Suddenly I'm angry with Tim O'Brien. What's wrong here? Is it my sense of the history of that period, my own experience of the deep-in and far-out women and men I knew and still know? It seems as though Mr. O'Brien has become afraid of the political meaning of William's sensible madness. Where William is consistently clear-sighted (which means he is more and more not out of his mind but out of the world's mind), Mr. O'Brien becomes devious and settles for mockery which usually means easy narrow characterization. In the case of the women this was particularly painful to me. William's love of Bobbi, the blonde poetry-writing stewardess, and his long pursuit of her seem fictionally just right. But the other women, his political comrades, are overly unattractive or extraordinarily beautiful. They seem to be the interfering author's clichéd decision. This is a tack a writer would take who is not particularly interested in the life and art of the nuclear age—or in any age for that matter. I believe that Mr. O'Brien is profoundly interested and probably dark with grief because of it, so I'm sorry to see these easy flaws.
What to do? What to do? William older, richer, madder, trying to be as American as possible owns a shovel and a stewardess wife. The hole he is digging in his backyard has become deeper. He has barricaded his wife and little girl in the upstairs bedroom. He is now using dynamite to deepen the hole when necessary. We begin to wonder whether he's digging for protection or burial.

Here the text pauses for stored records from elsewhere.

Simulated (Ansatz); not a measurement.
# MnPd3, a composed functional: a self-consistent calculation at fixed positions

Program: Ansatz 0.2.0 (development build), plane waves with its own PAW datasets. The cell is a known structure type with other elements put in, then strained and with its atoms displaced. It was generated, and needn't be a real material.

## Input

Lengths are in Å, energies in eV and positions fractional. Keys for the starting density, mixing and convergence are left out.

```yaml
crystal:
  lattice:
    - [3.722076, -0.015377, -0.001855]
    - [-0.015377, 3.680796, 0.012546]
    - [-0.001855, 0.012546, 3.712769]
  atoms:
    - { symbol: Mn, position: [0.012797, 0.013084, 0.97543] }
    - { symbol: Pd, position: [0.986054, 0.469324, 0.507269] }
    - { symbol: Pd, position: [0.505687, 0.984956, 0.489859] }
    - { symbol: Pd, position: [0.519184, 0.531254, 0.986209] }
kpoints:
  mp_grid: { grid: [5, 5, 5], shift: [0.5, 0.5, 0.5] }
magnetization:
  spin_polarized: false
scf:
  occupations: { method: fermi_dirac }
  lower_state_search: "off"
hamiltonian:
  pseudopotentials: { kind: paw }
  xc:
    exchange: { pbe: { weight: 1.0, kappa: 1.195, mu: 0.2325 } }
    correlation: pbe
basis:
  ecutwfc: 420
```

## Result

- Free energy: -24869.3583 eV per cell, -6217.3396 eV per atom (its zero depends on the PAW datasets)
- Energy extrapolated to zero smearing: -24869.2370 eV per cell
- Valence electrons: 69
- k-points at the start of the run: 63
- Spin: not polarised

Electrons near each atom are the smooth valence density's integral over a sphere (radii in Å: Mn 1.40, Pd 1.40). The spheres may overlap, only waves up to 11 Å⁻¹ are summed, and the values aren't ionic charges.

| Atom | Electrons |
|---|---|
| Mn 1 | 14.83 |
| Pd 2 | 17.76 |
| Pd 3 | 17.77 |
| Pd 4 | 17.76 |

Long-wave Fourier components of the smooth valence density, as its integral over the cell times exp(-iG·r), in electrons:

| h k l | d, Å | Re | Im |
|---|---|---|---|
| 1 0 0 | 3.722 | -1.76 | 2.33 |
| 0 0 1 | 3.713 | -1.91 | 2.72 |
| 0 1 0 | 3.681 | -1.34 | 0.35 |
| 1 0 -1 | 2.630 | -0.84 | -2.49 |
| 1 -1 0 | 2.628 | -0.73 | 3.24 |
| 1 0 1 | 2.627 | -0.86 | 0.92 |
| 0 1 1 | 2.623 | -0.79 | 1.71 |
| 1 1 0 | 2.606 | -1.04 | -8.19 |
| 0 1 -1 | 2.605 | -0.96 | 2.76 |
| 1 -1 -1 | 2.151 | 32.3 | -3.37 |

I wish the novel could have been either more surreal or less. It falls into an untranscending middle which muffles the important cry of "Doom, doom." I do wonder with William why we are not all out on the street comers and village greens crying "Stop!" I wish either William or Mr. O'Brien had been more thoughtful about the powerful places from which the real madness radiates; I know it's not from my worried next-door neighbor. Is this because of the general discomfort American writers have confronting political complexity, or the way we are all stuck (even against our will) in a trough of private, individualistic complaint? Still, I thank Tim O'Brien (who wrote that wonderful, inventive novel, Going After Cacciato) for pouring these important concerns into fiction, which is not fed often enough with such disparate and essential themes.